Most of the code is pretty straightforward and is already explained in part 1 of this series. We’ll do a brief look over the code now:

self.current_epoch = None
self.writer_real = None
self.writer_fake = None
self.criterion = None
self.opt_gen = None
self.opt_disc = None
self.discriminator = None
self.generator = None
self.latent_dim = latent_dim
self.batch_size = batch_size
self.num_epochs = num_epochs

self.device = torch.device(
    "cuda"
    if torch.cuda.is_available()
    else "mps" if torch.backends.mps.is_available() else "cpu"
)
self.out_channels = 1

Initializing the required class variables and setting device agnostic code so that GPU is used whenever available.

# Define the transforms
self.transform = transforms.Compose(
    [
        transforms.Resize(64),
        transforms.CenterCrop(64),
        transforms.ToTensor(),
        (
            transforms.Normalize(
                [0.5 for _ in range(self.out_channels)],
                [0.5 for _ in range(self.out_channels)],
            )
        ),
    ]
)

Defining the transformation that will be applied to the whole dataset. Here the notable points are the 2 for loops. This is necessary since until now we were working with images with 1 channel but now we will also be working with images with RGB color channels so in that case we define the mean and std for each channel. So if we want to train some other dataset like the CELEBA dataset, we will set the self.out_channels to 3.

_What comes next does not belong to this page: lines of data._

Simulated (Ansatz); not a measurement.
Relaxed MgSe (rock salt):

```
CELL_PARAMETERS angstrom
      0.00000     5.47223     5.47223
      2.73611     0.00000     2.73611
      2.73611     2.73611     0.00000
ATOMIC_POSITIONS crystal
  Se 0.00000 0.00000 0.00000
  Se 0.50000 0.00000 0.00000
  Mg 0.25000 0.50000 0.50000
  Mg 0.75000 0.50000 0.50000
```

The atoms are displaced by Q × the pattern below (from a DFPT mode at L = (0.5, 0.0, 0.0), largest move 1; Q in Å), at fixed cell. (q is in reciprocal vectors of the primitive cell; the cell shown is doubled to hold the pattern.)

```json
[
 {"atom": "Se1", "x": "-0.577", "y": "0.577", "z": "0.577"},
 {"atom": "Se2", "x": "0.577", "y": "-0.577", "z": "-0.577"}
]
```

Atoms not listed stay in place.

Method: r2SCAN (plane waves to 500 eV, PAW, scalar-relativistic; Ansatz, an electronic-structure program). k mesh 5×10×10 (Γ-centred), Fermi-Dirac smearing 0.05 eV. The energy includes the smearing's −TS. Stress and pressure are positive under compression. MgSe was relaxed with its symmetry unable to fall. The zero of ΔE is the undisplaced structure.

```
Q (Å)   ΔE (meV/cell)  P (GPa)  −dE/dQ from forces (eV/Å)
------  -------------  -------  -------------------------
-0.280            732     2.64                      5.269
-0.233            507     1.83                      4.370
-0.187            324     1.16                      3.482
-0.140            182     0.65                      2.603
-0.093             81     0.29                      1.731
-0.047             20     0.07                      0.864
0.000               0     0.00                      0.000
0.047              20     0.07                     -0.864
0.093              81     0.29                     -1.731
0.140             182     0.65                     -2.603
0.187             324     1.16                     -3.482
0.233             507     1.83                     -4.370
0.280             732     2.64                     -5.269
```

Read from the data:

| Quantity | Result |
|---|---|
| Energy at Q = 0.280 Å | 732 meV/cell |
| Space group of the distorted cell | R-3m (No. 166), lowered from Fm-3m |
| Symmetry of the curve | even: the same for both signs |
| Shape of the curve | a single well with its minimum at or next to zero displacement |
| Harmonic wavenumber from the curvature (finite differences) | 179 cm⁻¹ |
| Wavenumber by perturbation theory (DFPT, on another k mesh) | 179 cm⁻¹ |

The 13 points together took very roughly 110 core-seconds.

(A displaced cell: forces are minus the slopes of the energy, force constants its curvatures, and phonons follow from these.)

# Set the seed for reproducibility
torch.manual_seed(42)
# Generate fixed noise for generating images later
self.fixed_noise = torch.randn((self.batch_size, self.latent_dim, 1, 1)).to(
    self.device
)

self.dataset = datasets.MNIST(
    root="Data/", transform=self.transform, download=True
)

# Create a data loader
self.loader = DataLoader(self.dataset, batch_size=self.batch_size, shuffle=True)

We set the manual seed for the reproducibility of results and create a fixed noise that will be used to evaluate our generator’s training. Then we initialize the dataset using torchvision.datasets sub-module and then create a dataloader from this dataset.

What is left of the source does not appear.